If you build an applet on the platform with dxWDL, and want to
inspect it, use: dx get --omit-resources <applet path>
. This will refrain from
downloading the large resource files that go into the applet.
This section is intended for people interested in making modifications to the compiler, or building it on their own.
Download the Broad Institute tools, get the latest versions of cromwell and wdl4s. Currently, we are working with wdl4s version 0.11, and cromwell version 26.

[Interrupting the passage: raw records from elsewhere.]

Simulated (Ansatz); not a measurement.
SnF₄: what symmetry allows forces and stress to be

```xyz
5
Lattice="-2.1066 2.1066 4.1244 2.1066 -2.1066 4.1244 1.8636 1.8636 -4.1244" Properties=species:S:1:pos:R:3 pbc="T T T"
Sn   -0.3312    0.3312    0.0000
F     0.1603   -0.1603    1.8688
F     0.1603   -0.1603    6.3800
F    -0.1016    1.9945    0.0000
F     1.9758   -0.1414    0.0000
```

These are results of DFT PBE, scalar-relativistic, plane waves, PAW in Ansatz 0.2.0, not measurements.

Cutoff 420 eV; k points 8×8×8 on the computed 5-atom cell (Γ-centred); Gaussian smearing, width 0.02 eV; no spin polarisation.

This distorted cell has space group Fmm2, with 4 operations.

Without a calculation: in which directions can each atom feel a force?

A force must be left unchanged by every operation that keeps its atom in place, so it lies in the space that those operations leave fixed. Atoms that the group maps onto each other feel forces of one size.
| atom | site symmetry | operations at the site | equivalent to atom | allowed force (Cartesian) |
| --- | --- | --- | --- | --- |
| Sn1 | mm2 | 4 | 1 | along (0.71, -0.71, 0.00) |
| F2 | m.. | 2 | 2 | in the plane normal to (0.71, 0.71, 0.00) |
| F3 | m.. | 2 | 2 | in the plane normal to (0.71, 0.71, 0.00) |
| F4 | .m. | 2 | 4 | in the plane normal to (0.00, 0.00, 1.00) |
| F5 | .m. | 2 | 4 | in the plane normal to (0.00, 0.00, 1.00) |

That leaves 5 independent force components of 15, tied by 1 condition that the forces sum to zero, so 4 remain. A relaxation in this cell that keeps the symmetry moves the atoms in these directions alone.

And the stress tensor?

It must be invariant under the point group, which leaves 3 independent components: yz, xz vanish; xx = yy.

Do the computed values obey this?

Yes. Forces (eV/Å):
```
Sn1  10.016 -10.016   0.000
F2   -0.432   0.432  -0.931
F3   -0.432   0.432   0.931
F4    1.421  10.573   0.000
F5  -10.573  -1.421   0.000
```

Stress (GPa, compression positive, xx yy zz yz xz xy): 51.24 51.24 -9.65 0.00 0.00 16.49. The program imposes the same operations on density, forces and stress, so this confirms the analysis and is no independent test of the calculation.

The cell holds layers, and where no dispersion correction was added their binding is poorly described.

The instructions here assume an Ubuntu 16.04 system (Xenial).
Install java v1.8
sudo apt install openjdk-8-jre-headless
Install Scala
wget www.scala-lang.org/files/archive/scala-2.12.1.deb
sudo dpkg -i scala-2.12.1.deb
Get sbt
, this is a make like utility that works with the scala
language.
echo "deb https://dl.bintray.com/sbt/debian /" | sudo tee -a /etc/apt/sources.list.d/sbt.list
sudo apt-key adv --keyserver hkp://keyserver.ubuntu.com:80 --recv 2EE0EA64E40A89B84B2DF73499E82A75642AC823
sudo apt-get update
sudo apt-get install sbt
Running sbt for the first time takes several minutes, because it downloads all required packages.
Checkout the code, and build it.
git clone https://github.com/dnanexus/dx-toolkit.git
git clone https://github.com/dnanexus-rnd/dxWDL.git
make -C dx-toolkit java
mkdir dxWDL/lib && cp dx-toolkit/lib/java/dnanexus-api-0.1.0-SNAPSHOT-jar-with-dependencies.jar dxWDL/lib
cd dxWDL && make all
The dxWDL/lib subdirectory contains the java bindings for dnanexus, the dxjava jar file. This allows the compilation process to find dx methods, without including them in the final (fat) jar file. In order to compile a WDL file into a dx-workflow, do:
make asset
This will create an asset that includes all the applet dependencies in the current
dx project. Record the asset id, record-xxxx
.
Then:
./dxWDL compile yourWorkflow.wdl --asset record-xxxx
sbt keeps the cache of downloaded jar files in
${HOME}/.ivy2/cache
. For example, the WDL jar files are under
${HOME}/.ivy2/cache/org.broadinstitute
. In case of problems with
cached jars, you can remove this directory recursively. This will make
WDL download all dependencies (again).
The main idea is to compile a WDL workflow into an equivalent DNAnexus workflow, enabling running it on the platform. The basic mapping is:
- A WDL Workflow compiles to a dx workflow
- A WDL Call compiles to a dx workflow stage, and an applet (including invocation of dx-docker when called for)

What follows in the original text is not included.